Putin stops short of declaring war during Victory Day celebration
It could have been a moment of triumph.
If Vladimir Putin's February invasion of Ukraine had gone as planned, the Russian president would have been reviewing Monday's Victory Day parade on Kyiv's Independence Square — claiming a triumph as glorious, in his view, as 1945 itself.
Instead, his troops were marching through Red Square in Moscow with a fraction of the hardware they usually display and none of the aircraft — and the comparisons he drew were not between two Victories, but two bloody but righteous struggles.

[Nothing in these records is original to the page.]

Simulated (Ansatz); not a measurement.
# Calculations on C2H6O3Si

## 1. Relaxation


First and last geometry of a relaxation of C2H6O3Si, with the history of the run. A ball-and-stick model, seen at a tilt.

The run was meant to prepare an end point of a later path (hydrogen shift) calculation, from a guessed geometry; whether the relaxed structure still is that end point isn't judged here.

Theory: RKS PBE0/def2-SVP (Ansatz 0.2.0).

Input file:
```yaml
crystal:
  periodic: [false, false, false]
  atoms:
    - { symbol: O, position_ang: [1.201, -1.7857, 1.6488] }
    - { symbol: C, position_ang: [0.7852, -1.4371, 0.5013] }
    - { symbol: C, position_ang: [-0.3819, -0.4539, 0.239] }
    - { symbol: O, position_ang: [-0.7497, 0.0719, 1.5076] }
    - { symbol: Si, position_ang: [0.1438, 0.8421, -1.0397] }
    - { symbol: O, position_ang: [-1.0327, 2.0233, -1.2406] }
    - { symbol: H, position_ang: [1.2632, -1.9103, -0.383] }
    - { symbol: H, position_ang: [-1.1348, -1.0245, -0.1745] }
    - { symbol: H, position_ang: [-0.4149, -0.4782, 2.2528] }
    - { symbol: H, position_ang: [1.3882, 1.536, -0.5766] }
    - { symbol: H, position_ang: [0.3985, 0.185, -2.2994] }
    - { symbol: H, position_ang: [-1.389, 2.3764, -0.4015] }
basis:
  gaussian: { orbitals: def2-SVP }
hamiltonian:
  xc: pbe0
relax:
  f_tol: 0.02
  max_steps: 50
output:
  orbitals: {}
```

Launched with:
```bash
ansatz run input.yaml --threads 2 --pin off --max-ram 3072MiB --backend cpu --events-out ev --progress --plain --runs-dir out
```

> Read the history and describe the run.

Putin was always going to compare the war in Ukraine with the Second World War in a bid to rally the country. But he did not, as some predicted, claim “mission accomplished.” Nor did he use it to formally declare war or announce mass mobilization.
Putin delivered an orthodox Victory Day speech: praising the generation of Soviet men and women who crushed the German Nazis, urging Russians to try to live up to their memory, and invoking the victory as an almost mystical bond holding the nation together. But everyone knew this year was about another war, and he quickly came to the point.
He invoked the memory of Soviet soldiers who fought the Nazis “at Kyiv Minsk, Sevastopol and Kharkiv — just as today you are fighting for our people in Donbas, for the safety of our mother Russia.”
Russia, he said, had always stood for peace and the prevention of a repetition of the horrors of the Second World War. In the past year, it had proposed a dialogue on the indivisibility of security. But the West had other ideas.
It armed Ukraine, which was preparing it for a “neoNazi” attack on the Donbas. Kyiv might even have developed a nuclear bomb, creating an “absolutely unacceptable threat to our security, right on our borders.”
“The threat was growing day by day. It was the correct, timely, and absolutely only possible decision,” he said of his decision to invade. In fact, if he hadn't started this war, there could have been an even bigger one, he said.
In the end, he told his soldiers they were fighting a just, noble war in the same tradition as their grandparents.